My second T has a small brass radiator and was not running when I got it. After I got it running, I found that the water pump that was on it was seized. I didn't have a short belt to put on, but I did have the Texas T water pump that I had removed from the other car, so I put it on. That was 8 years ago, and it doesn't leak or throw belts, or get hot. I do a lot of parades and idling in this car and it never boils.
My third T also has a small brass radiator, no pump, and only two blades on the fan. It will begin to get hot if it idles for a long time, but never during normal driving or slow driving. If I had all four blades on the fan, it probably would not get hot even when idling.
Since your present pump leaks, I would try running without one first. If it runs hot, a water pump is cheaper than a radiator, so try that next. Fixing your leaking pump could be fun, and cheap too.
Just a word to the wise regarding Motometers. I have always use one and think it works great. They can however trick you into thinking everything is hunky-dorey when your engine is actually seriously overheating. As Peter mentioned, the temp bulb doesn't touch the water, so if the water level is really low the motometer will show"cool" or "cold" while the engine is actually overheated.
I got to experience this after a long pull uphill going to Petite Jean, Arkansas. I was relieved to see the mercury start to drop but relief turned to curiosity and then to disbelief as the mercury dropped out of sight. After pulling over and shutting off the engine, my T buddy Walt Crist (rip) and I could hear no bubbling nor steaming, only a dry crackling noise accompanied by a "hot" smell. The paint was bubbling on the head and there wasn't a drop of liquid in the cooling system! That 3 row radiator always did need frequent topping up but my T has never had a water pump in spite of it.
At the risk of being further ostracized and even less respected, I'll give you my take on motometers. I wouldn't bother. I do have one on my A. It is ridiculously inaccurate. It would take a trip to the surface of the sun to get it into the circle. Normal operating temperature shows no red at all. If I do see 1/8"-1/4" of red, I notice rough idle first, which makes me look at the motometer. It is essentially useless. Someone on a Model A forum many years ago told me to toss it and not worry about it. I did not toss it, but I did quit worrying about it. So much so that the thought of putting one on either of the T's has never crossed my mind.
In reference to Gerald's question, I've run all day with temps in the 50 degree range with no trouble. Car ran great. The thermosyphon system is self regulating. Water doesn't flow until there is a temperature differential in the water. Then the rate of flow is regulated by the amount of differential. If it's only a few degrees, it circulates slowly. If the water in the engine is several degrees hotter than that in the radiator, it circulates faster. If the water in the engine is many many degrees hotter that in the radiator, it circulates even faster. I suspect your motometer reading is the only reason you feel you are not 'keeping a good running temperature'. I wouldn't worry about it. Plenty of T's ran just fine for many years with no concern for good running temperature.

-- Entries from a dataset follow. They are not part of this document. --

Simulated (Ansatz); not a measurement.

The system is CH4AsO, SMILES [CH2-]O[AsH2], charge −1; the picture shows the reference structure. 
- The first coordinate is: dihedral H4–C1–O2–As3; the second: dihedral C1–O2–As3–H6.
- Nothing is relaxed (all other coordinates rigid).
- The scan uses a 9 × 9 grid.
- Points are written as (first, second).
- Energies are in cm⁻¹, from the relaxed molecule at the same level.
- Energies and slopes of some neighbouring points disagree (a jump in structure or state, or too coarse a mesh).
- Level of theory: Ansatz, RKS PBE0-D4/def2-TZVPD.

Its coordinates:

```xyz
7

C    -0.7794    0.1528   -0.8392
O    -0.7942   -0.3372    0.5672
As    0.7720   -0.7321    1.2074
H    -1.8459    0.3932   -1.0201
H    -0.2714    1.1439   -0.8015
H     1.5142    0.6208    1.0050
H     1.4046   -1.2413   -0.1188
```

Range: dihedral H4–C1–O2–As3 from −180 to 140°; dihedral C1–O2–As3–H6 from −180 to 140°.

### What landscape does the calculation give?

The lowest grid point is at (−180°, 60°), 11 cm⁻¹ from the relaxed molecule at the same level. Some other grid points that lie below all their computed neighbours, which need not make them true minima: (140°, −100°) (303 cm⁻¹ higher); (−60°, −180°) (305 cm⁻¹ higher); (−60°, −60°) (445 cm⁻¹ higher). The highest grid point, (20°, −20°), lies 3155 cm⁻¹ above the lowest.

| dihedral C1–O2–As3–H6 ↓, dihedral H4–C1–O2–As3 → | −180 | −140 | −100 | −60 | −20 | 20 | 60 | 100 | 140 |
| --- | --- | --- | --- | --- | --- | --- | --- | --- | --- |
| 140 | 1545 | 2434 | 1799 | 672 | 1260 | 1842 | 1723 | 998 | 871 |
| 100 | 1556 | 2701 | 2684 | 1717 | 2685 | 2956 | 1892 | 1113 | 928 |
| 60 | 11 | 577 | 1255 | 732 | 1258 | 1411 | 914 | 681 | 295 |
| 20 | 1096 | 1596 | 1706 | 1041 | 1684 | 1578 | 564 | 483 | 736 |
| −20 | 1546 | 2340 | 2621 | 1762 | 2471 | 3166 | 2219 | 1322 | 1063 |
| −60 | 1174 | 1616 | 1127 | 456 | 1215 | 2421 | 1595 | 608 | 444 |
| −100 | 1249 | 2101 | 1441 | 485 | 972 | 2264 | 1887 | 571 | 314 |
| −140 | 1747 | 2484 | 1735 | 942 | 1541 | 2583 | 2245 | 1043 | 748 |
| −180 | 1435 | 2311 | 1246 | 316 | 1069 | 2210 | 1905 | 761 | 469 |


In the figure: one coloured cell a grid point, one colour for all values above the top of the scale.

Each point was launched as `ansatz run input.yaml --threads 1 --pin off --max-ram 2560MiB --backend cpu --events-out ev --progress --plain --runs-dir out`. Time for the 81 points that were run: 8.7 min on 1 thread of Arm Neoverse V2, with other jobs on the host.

I could be wrong, but I suspect the original users of motometers were a lot more concerned about making sure they were not overheating than they were about making sure they were up to 'a good running temperature'.
Its not hard or expensive to put a mechanical gage under the dash for a second opinion of a moto meter. I have both and found that with different speeds a small change can keep enough water in the system for a longer drive with a cooling system that needs cleaning. You never know what was put in them in the past.
Brian, 35 years ago I had a '15 Touring that ran VERY hot in parades and stop and go traffic. The radiator was good, so I put in a pump. It helped, a little. But, the car still didn't like being in parades.
I now have a '27 Roadster Pickup. When the engine was rebuilt, it came back to me very tight. The engine re-builder suggested I add a pump during break-in to help keep the temps level. I followed his break-in instructions and I now have a very good running T. It does just fine in parades too. I probably don't need the pump anymore; but since it doesn't leak or throw belts, I left it on.
There is no absolute or correct answer to the question about water pumps on Ts. If it helps your car's drivability and you feel better for having it, use it.
Finally, in response to your question about Vaporizers. My '27 has a Holley Vaporizer. It runs fine and I really like the look of it under the hood. You asked about gaskets for the vaporizer plate. Do not use any on either side of the plate. Just be sure that the machined surfaces that the plate sits between are true and completely clean / free of debris. Attached is a photo of my vaporizer carb.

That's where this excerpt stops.